Making Tax Digital for VAT was one of the biggest changes in business accounting for decades. It means businesses above the VAT threshold have to adopt some form of digital accounting for their VAT records.
The government says that, as of 9 March 2020, more than 1.4 million businesses had joined the new service. More than four million VAT returns had been submitted successfully using Making Tax Digital-compatible software, with more than £41bn of payments and over £13bn in repayments having successfully flowed through the new system.
For Emily Smith, practice manager at Finlayson & Co near Huddersfield, the announcement of Making Tax Digital (MTD) for VAT back in 2017 inspired an ongoing digital transformation for her practice and its client portfolio.
The firm went from 10% of clients on cloud accounting to 80% of clients upon MTD for VAT’s introduction, with the aim of that being 100% as MTD progresses into income and corporation tax mandation in the future.
We spoke to Smith at the time of MTD’s introduction in 2019 to get her perspectives on how MTD for VAT plans progressed within her practice, and spoke to her again recently for an update.
Her story represents an inspirational example of how clients can be encouraged to adopt digital solutions – regardless of whether that’s for compliance reasons, or simply because it’s the best thing for them.
Inspiration and initial steps
The announcement of Making Tax Digital was a wake up call for many within the accountancy industry, not least Finlayson & Co’s sole partner, David Finlayson. Those of the firm’s clients that had embraced computing for their accounting mostly relied upon spreadsheets.
“We had nothing in place,” said Smith. “We had absolutely no cloud software available for clients. Basically, my boss said to me, ‘Right, you need to find out what’s happening – and find the solution!’
“I went to exhibitions and road shows across the UK. My job was to roll out Making Tax Digital in the practice and put together a plan.”
It became clear during her searches that there were many options.
“We decided to take a stance of embracing one cloud accounting solution instead of a variety,” she said. “We’re a small firm and we didn’t have the resources to be sending one person to train on one cloud solution, and somebody on another.”
The initial step following this was to start filtering the client list. This was about more than simply splitting the list into VAT and non-VAT clients.
It was about identifying the level of support each business would require, and ensuring they received it long before their first Making Tax Digital for VAT deadline.
Smith said: “Initially, we started with the ones I knew were up for digitalisation – the ones I knew that are very techy.
“Typically, they were millennials. They wanted the cloud. They wanted something that was easier for them to use. Then we worked our way down to the clients who were still using cash books for their accounting.
Demos and training
Initial communications with clients were via letter but this wasn’t a simple mail merge full of boilerplate text.
“Each letter told the client when they had to start using the software, based on their year end,” said Smith. “We told them the costings and offered incentives to get them to switch earlier – we sold the software at cost, for example, and fixed that price for the year.
“We had to spread our workload. To do that, we knew we’d have to take the hit.”
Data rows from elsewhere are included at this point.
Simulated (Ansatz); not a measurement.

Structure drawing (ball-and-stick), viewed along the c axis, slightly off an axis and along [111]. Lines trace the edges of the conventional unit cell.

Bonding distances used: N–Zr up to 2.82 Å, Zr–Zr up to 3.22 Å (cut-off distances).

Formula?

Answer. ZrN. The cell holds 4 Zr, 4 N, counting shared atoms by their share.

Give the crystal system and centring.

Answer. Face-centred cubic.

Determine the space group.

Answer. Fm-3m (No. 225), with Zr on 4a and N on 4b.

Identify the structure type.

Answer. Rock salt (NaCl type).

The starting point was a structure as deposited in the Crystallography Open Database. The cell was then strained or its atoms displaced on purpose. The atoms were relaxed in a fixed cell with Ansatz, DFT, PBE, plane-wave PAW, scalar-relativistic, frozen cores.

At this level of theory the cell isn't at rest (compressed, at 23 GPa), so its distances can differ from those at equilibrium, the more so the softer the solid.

Clients who responded were given free demonstrations of the software and even offered a free initial training session. The clients who “had a good brain when it comes to digital”, as Smith said, required perhaps a few hours of training.
Those who relied on paper-based accounting required up to 11 hours of training, said Smith, and again those who signed up early got this free in an attempt to avoid the crush.
“Our initial worry was that it would be a car crash – that these clients wouldn’t know what they’re doing,” she said.
“But by offering them 100% support throughout the financial year and being there to guide them when they had queries, we’ve avoided that.”
The demonstrations were held in local pubs, where the rooms were free. They alternated evening and afternoon sessions to ensure maximum participation, and offered refreshments.
Smith said: “We ensured we only had about 15 to 20 people at each session. That felt more personal. Everybody who came signed up – 100% take up.
“We took questions and because we weren’t in the office, or a meeting room, it was much more relaxed. There were all sorts of businesses there, so it was social as well.”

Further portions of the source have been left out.